In her 1972 book Old Age, Simone de Beauvoir points out how if older people show the same desires, feelings and needs at the young, they’re regarded with disgust; the sexuality of older people is seen as revolting, ludicrous, at best comical. And yet the film did well.

Female actors have always been aged in dog years. A classic example is Sally Field playing Tom Hanks’ mother in 1994’s Forrest Gump, despite being just 10 years older than him; six years earlier, in another film, Punchline, she’d been his co-star. 

The James Bond franchise has been normalising multiple-decade age gaps between middle aged men and very young women since the franchise’s inception: peaking with the 30-year gap between Roger Moore, 53, and Carole Bouquet, 23, in 1981’s For Your Eyes Only, to the most recent 17 year gap between Daniel Craig and Lea Seydoux in 2021’s No Time To Die. 

Casting a love-interest Bond Woman, rather than a Bond Girl, has never happened.

In 1950, Gloria Swanson played Norma Desmond in Billy Wilder’s classic Sunset Boulevard — a star of the silent era, Norma Desmond is finished, rattling around her mansion, discarded and insane. She’s 50. And yes, average female life expectancy in 1950 was 71 years, but male life expectancy was 65 and they were still casting Cary Grant, Clark Gable, Gary Cooper — all born around 1900 — as leading men in the 1950s.

In the 1960s, a subgenre of film — hagsploitation — presented older women as either mentally incapable or homicidal; while Whatever Happened To Baby Jane (1962) or Hush, Hush Sweet Charlotte (1964), made compelling by Bette Davis, were the best of a B-list bunch, they still depicted older women as mad hags. 

Glenn Close in 1987’s Fatal Attraction — a more recent example of hagsploitation — is the original bunny boiler, yet her cry of rage at Michael Douglas when he ghosts her — “I’m not going to be ignored!” — has clanging resonance.

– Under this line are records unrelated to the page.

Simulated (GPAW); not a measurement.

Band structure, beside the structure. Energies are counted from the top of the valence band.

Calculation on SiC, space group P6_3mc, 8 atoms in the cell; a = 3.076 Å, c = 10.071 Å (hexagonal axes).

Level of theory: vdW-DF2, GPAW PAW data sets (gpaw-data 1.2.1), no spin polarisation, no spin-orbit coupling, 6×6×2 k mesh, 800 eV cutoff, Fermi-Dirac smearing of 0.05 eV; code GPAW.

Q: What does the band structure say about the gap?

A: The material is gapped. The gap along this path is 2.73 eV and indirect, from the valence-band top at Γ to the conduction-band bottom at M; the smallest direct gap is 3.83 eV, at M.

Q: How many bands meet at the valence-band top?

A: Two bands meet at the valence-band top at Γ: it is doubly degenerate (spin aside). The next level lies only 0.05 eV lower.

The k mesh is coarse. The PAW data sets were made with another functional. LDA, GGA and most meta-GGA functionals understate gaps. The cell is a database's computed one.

“It’s a metaphor,” writes Victoria Smith in Hags: The Demonisation of Middle Aged Women. “It captures that feeling of having been fucked then ghosted by life itself… This active ignoring is not the same as the end of objectification. You’re still an object; you’ve just changed in status from painting or sculpture to, say, hat stand.”

As an older woman, you still exist, you are still seen — but as a Karen, a hag, a cougar, a joke.

Which is why the current crop of Golden Globes, Baftas, and Oscars appear to be breaking (slightly) free from Hollywood’s entrenched tradition of double-standard ageism. 

Pamela Anderson attending the EE Bafta Film Awards 2025, at the Royal Festival Hall, Southbank Centre, London.
Pamela Anderson attending the EE Bafta Film Awards 2025, at the Royal Festival Hall, Southbank Centre, London.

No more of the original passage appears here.